Criticizing

Concept: Generally, there are two means of giving feedback to another person—advice or criticism. Those who favor empathy and understanding of others wish for other well-intentioned people to succeed in their goals and offer advice to help them. A narcissist is averse to the success of others as another’s success threatens the narcissist’s self-esteem (due to seeing that success as a personal loss). To avoid this outcome, they often couch their feedback as advice but give criticism and thus attempt to lower the other’s self-esteem. This serves the dual purpose of making the receiver doubt their ability to achieve success to sow doubt and increase the chance of failure, but also to prop up the narcissist’s fragile ego when the receiver believes the criticism and thus validates the narcissist’s superiority.

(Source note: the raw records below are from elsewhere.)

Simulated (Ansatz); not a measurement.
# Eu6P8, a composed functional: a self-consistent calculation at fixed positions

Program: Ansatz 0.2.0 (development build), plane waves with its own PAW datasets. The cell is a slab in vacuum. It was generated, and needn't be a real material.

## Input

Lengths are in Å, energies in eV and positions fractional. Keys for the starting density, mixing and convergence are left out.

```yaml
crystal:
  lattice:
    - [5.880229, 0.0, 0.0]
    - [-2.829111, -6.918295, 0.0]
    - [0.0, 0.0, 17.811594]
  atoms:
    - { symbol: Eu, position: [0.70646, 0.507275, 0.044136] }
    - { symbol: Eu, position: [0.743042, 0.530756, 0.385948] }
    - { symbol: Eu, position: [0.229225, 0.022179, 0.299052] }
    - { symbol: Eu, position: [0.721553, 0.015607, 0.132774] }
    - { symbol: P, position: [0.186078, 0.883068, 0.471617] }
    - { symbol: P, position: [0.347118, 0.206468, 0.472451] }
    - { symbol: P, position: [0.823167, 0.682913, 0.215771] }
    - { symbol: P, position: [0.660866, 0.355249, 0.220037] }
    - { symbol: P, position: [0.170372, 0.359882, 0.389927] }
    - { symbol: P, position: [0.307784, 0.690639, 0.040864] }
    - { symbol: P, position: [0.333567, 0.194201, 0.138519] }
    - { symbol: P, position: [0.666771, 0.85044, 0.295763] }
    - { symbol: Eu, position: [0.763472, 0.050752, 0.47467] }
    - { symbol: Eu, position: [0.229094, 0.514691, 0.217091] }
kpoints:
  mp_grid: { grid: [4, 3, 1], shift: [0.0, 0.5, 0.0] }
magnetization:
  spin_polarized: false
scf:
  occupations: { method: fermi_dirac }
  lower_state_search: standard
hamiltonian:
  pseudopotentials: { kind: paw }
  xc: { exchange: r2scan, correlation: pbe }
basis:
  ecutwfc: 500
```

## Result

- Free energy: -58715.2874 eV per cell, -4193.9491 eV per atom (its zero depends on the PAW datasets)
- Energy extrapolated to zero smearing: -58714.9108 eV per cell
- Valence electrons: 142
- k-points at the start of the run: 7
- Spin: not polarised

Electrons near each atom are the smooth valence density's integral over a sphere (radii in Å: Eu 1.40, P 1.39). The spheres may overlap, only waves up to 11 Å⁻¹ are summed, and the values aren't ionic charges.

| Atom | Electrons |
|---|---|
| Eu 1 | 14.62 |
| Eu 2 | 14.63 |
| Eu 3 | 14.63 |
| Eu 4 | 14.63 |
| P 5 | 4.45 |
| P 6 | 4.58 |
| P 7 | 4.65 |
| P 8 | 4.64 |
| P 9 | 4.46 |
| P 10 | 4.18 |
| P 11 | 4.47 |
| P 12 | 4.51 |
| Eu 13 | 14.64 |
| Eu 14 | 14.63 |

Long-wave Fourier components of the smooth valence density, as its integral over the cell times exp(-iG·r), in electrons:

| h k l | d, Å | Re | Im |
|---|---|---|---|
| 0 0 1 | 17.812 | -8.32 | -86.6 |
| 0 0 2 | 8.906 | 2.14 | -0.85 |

Testing someone who you suspect of narcissism: Figure out some goal that would benefit you but not the suspected narcissist to ensure a pure test. Ask the suspected narcissist for advice on how to achieve that goal and reason about whether the response falls into the category of criticism or advice. If you hear words like, “You don’t seem ready for that” or “I don’t think you have what it takes,” those are some good indications of their narcissistic disposition.

Examples:

  1. “Yeah, I don’t think you should ask Sonia to marry you unless you want to be disappointed. Honestly, I get the sense she knows she can do better but feels bad for you because, well, you know.”
  2. “He only succeeded because of luck! Everyone knows Rashad is a moron.”
  3. “She’s always going to fail because she’s a backstabber and a traitor.”

Advice: Criticism is about a person on a personal level. Anyone may criticize others, but when someone does this as the default position, it exposes people as more self-serving than other serving. You should ask yourself when in or starting a relationship with a narcissist, “How long before they do battle against my self-esteem too?”